Björk isn’t the first name that comes to mind when the word "Oscar" is bandied about. But the buzz is building for the Icelandic singer, whose first starring role won her a best-actress prize at Cannes this year.
The film, Dancer in the Dark, is gradually opening across North America after winning Cannes’ top honor - and a bit of old-fashioned controversy in rumors of disputes between its star and Danish writer/director Lars Von Trier (Breaking the Waves).

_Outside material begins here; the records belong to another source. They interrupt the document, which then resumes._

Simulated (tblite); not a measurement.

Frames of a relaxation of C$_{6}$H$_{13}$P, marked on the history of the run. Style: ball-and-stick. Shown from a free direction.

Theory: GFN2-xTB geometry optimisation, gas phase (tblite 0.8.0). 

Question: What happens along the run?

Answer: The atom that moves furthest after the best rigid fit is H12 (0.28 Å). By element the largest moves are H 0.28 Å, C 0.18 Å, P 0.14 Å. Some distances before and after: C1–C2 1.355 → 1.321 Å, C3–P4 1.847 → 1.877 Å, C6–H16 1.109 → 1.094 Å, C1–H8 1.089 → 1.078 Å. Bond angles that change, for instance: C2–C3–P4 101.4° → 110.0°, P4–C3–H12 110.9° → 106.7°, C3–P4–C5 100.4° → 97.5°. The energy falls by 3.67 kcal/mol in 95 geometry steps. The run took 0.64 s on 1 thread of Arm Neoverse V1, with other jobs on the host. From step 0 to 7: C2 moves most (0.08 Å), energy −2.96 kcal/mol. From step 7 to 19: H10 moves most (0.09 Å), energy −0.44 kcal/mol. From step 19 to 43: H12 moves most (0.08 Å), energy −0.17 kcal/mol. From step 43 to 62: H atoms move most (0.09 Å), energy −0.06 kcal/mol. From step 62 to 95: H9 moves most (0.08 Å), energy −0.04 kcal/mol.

Which is why the 35-year-old musician still sounds a bit amazed by Academy Award talk. "For me, it’s so way out ! The music and film worlds are such different worlds. I know people in L.A. who think music is like religion, and I can relate to that. It’s interesting to see another world has the same passion for things, and I’m completely flattered - especially when you do something out of your way and the universe acknowledges that."
Her performance - as Selma, a Czech factory worker losing her sight and saving for an operation that would protect her son from the same fate - has earned her more film offers, but she says she will never make another movie.
"I don’t want to sound ungrateful, but my mission in life is music - and I’m firm with it," she says. "That’s how I felt before the film. Doing the music and the whole thing felt creative, and that’s why I made an exception. These people who do music and are amazing actors, I don’t agree with that. I’m stubborn and loyal, and music has saved my life 9,000 times."
It was music that drew her into Dancer in the first place. She agreed to compose songs for scenes in which the scrimping mom escapes from her drab life into old MGM-style musical fantasies. But she hesitated before taking the role, which Von Trier had created with the singer in mind.
Von Trier found himself intrigued by a widely reported incident at Bangkok’s airport. Björk, a single mother, was with her 10-year-old son, Sindri (now 14), when a photographer began taking pictures. Björk went wild, attacking the man.
"It’s the sort of thing you’d never do for yourself," she says. "There’s a lot of good stuff with my job ; I’m lucky. And I’m willing to take on the not-so-nice things that come with my job. It’s fair. But when it starts to leaking over to my family or especially my child, I get very protective."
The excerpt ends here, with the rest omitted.